Don’t Sleep on THE SISTERS BROTHERS

If you, like me, didn’t get a chance to see The Sisters Brothers in theaters last fall, or if you had no idea of the film’s existence/no interest in seeing it, the film is now available on Hulu and you should make every effort to right that wrong and enjoy a Western film with a big, broken heart, an off-beat sense of humor, and quietly powerful ruminations on the effect of life lived in violence.

The titular duo are Eli (John C. Reilly) and Charlie (Joaquin Phoenix), guns-for-hire carving a bloody trail across the American West in 1851. Director Jacques Audiard quickly establishes that the Sisters are almost frighteningly effective: when they set themselves to killing, people get killed. That’s more than enough for Charlie, a man who leans hard into his worst nature, relishing those moments when he really gets to let his demons loose. And when he doesn’t have a job to occupy his mind, Charlie’s quick to find the nearest saloon to try and drown those demons down.

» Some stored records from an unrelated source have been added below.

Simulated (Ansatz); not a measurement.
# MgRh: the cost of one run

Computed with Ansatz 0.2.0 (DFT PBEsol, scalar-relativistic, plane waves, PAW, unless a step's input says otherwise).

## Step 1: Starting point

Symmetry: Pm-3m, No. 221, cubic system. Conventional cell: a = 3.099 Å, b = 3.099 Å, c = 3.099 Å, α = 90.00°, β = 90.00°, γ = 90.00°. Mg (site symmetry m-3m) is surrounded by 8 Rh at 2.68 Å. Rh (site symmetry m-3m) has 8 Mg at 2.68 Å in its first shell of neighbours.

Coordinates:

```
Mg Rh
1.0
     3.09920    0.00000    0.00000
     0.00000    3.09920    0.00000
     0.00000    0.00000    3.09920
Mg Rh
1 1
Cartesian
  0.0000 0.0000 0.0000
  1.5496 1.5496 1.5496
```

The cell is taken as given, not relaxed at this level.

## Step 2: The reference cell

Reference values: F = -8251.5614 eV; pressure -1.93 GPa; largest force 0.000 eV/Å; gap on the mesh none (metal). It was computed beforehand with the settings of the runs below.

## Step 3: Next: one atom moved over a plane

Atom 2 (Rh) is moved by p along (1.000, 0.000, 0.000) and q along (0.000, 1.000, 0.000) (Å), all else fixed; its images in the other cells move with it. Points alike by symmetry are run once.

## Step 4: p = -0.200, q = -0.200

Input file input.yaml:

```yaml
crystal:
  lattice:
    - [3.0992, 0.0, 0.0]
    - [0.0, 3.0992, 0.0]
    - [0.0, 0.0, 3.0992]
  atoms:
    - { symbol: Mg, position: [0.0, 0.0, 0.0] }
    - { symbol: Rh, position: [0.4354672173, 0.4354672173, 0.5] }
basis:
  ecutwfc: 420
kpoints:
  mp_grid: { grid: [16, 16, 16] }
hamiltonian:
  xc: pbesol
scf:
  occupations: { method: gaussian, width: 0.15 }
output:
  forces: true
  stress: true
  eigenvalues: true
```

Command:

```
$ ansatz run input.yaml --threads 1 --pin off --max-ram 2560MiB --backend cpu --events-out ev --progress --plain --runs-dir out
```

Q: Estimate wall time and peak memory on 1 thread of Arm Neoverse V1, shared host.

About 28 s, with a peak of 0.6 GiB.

Eli’s the one who actually seems to wrestle with their actions, and this might be the best use of Reilly and that glorious hangdog face of his since…Jesus, this might be the best use of him ever. Reilly’s a producer on this, and he actually bought the rights to the book seven years before the movie finally got made. I haven’t read the book (by Patrick deWitt), but if it’s anything like the movie, it makes sense that Reilly would see something special for him to play. Eli’s every bit as efficient a killer as his brother, but he wears the cost around his neck like a whetstone. Judiciously doled out backstory gradually reveals that Eli continues in this line of work as a twisted kind of penance, and Reilly’s innate warmth juxtaposed with the bottomless weariness of his eyes says more than any monologue could about the toll this life has taken on his soul.

Most importantly, despite the disparity in their appearances, Reilly and Phoenix are credible as siblings, as people who know each other down to their bones, for better or worse. If you don’t buy the bond between them, the movie fails, full stop. Reilly and Phoenix make it work, and each man brings new and interesting shades out of the other.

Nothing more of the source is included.